Mozilla has announced further carrier and handset manufacturer support for its Firefox OS mobile operating system, with the first devices powered by the OS due to launch commercially in Brazil in early 2013 through Telefonica’s commercial brand, Vivo.
As the latest in a line of operator-backed mobile OS initiatives, the Firefox OS is a pared-down platform which relies solely on web technologies for its applications, outside of core phone functions.
Despite being an interesting academic exercise, it is unclear how the OS will be able to successfully compete in the crowded smartphone marketplace, even with the support of operators and handset companies. While Ovum does believe that the future of mobile application development is in web technologies, the limitations of the device combined with its projected cost means that the device will struggle to achieve commercial success.
Carriers try once again to own the platform
This new agreement is an extension of the partnership formed by Telefonica and Mozilla earlier in 2012 at Mobile World Congress. New operators joining Telefonica are Deutsche Telekom, Etisalat, Smart, Sprint, Telecom Italia, and Telenor. Additionally, TCL Communication Technology (under the Alcatel One Touch brand) and ZTE have agreed to manufacture the first devices to feature the new Firefox OS.
This is certainly not the first time operators have got involved with operating systems; LiMo and before that SavaJe were tried (and failed) attempts by operators to wrestle control of the platform back from handset companies and OTT players.
By extension, the Wholesale Application Community (WAC) could also be viewed in the same light, albeit focused on the application level rather than the underlying platform. However, as these previous initiatives have illustrated, operator support is certainly no guarantee of a platform’s success, in fact the added complication of having multiple partners could actually be detrimental to the success of the project.
Mozilla involvement in the project comes from fear that the company may get cut out of the mobile browser market. While a major player in the desktop market with around 25% market share, as Internet usage shifts to mobile its future is less certain. Unlike on PCs, there is limited support for third-party browsers on the more tightly controlled mobile platforms, with Android currently the only major smartphone platform which supports third-party browser runtimes. By building a platform around its mobile browser engine, Mozilla is trying to ensure it is not locked out of mobile entirely.
Market not ready for web-only mobile apps
Much like Chrome OS in the desktop, Firefox OS is an interesting academic exercise that will test the limits of what is currently possible with mobile web technologies. As outlined in our Devices 2020 research, Ovum believes that web technologies are the future for mobile development.
However, we do not think that the web-only Firefox OS will facilitate a dramatic change in the approach to mobile application development. There is already good support for HTML5 web technologies on the existing major smartphone platforms, meaning that there is little need for another platform in order to drive their adoption forward. Despite their shortcomings, native mobile applications currently fulfill a valuable role in the mobile ecosystem and are both understood and popular with consumers.

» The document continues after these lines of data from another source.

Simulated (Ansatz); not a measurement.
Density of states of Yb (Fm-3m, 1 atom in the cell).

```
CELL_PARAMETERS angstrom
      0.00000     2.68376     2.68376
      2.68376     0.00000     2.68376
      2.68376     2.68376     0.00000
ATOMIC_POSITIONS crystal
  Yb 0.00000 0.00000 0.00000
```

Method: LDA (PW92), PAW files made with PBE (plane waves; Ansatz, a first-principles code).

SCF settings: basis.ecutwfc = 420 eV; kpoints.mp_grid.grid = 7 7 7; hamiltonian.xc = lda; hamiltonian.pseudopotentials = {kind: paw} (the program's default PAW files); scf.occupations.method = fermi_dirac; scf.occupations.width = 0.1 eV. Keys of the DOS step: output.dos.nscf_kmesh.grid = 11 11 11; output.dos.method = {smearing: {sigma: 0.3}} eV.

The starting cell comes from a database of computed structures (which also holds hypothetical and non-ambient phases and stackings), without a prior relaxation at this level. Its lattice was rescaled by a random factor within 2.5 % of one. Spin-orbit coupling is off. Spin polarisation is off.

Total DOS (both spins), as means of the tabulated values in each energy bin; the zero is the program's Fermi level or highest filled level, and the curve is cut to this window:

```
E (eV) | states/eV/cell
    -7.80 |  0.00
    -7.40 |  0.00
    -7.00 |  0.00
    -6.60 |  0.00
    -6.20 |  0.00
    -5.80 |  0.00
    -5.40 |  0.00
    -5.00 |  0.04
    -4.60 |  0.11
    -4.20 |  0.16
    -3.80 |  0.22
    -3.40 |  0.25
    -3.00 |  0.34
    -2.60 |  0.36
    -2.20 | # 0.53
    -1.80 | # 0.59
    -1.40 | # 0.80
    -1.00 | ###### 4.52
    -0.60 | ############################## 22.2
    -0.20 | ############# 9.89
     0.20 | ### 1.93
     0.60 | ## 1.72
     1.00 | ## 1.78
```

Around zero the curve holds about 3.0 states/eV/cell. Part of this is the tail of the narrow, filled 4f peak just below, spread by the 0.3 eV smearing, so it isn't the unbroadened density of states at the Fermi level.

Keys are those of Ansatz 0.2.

We therefore believe that the transition to web technologies will be more gradual than the wholesale switch proposed by Firefox OS, with consumers continuing to use a mix of native and web applications rather than limiting themselves one way or another.
Despite assurances, cost will be a major barrier to success
Another significant barrier to the success of Firefox OS will be cost. The Firefox OS devices will be targeted at emerging markets, where they will be competing with low to mid-tier Android devices. From a consumer perspective, the Firefox OS devices will offer less functionality than comparable Android devices, without access to embedded Google services and the hundreds of thousands of third-party applications available on Android devices.
In order to be competitive and attractive to users, the Firefox OS devices will therefore need to be significantly cheaper than similar Android devices. The consortium has clearly acknowledged this and Telefonica has stated that the devices will be available for $50 (€40) excluding operator subsidies.
However, we find it hard to believe they will be able to achieve this price point as they will be very similar in construction to comparable $150 to $200 Android handsets, and it is not clear where the savings will come from to drive the cost down to this level. The devices will still require a relatively high-end processor (the announcement pointed towards Qualcomm’s Snapdragon chipsets) in order to run HTML5 web apps.
Additionally, the devices will require all the other components normally found in more expensive devices, such as screens, memory, and cellular radios. Removing middleware components will free up some memory and processor cycles, but will not make a fundamental difference to the cost of the devices.